Consuming the Twitter Streaming API

eventedio eventmachine twitter

Fri Mar 19 11:01:54 -0700 2010

If you’ve been using polling to track Twitter search terms (totally random example), you may have wondered if there is a more efficient and reliable method. The Twitter streaming API is a potential solution.

Try out the sample stream with curl:

$ curl http://stream.twitter.com/1/statuses/sample.json -uYOUR_TWITTER_USERNAME:YOUR_PASSWORD

Track a term in realtime, like “ruby”:

$ curl http://stream.twitter.com/1/statuses/filter.json?track=ruby -uYOUR_TWITTER_USERNAME:YOUR_PASSWORD

How do you integrate this into a Ruby app? Standard HTTP clients such as RestClient and HTTParty aren’t appropriate, since they’re designed for atomic HTTP requests, not streaming. With this API, you want to keep the socket open indefinitely, decoding JSON one line at a time.
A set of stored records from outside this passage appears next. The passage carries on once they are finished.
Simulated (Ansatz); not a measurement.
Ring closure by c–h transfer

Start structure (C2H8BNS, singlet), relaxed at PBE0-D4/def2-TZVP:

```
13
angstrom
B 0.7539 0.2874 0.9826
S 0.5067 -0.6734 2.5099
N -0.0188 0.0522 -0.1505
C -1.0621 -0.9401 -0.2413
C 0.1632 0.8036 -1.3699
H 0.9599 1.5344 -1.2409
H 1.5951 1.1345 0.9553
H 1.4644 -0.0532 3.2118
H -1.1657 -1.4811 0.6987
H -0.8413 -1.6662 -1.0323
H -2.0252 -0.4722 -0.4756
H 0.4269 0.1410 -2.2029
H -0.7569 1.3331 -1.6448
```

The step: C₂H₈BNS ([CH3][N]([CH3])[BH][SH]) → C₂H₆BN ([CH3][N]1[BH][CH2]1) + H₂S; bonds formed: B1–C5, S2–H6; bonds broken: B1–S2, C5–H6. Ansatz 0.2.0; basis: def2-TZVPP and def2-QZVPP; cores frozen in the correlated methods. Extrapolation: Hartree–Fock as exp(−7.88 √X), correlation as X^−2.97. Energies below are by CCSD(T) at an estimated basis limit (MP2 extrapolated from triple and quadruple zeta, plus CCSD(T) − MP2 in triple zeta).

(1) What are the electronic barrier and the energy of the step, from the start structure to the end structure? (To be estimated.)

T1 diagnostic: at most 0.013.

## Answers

Async I/O is the right tool for this job. Here’s an example script using Ilya Grigorik’s evented HTTP client. Install the em-http-request gem, then:

require 'eventmachine'
require 'em-http'
require 'json'

usage = "#{$0} <user> <password>"
abort usage unless user = ARGV.shift
abort usage unless password = ARGV.shift

url = 'http://stream.twitter.com/1/statuses/sample.json'

def handle_tweet(tweet)
  return unless tweet['text']
  puts "#{tweet['user']['screen_name']}: #{tweet['text']}"
end

EventMachine.run do
  http = EventMachine::HttpRequest.new(url).get :head => { 'Authorization' => [ user, password ] }

  buffer = ""

  http.stream do |chunk|
    buffer += chunk
    while line = buffer.slice!(/.+\r?\n/)
      handle_tweet JSON.parse(line)
    end
  end
end

Run this at the command line with your Twitter username and password as arguments, and it will start printing out results. In a real app, you’d replace the body of handle_tweet with code to do something like inserting the result into your database.

Note that, even in a production app, you should never run more than one of these processes. It’s a background worker of sorts; you can think of the open socket as a queue that’s delivering jobs. But since this queue can’t split the work among multiple workers, you’re limited to just one.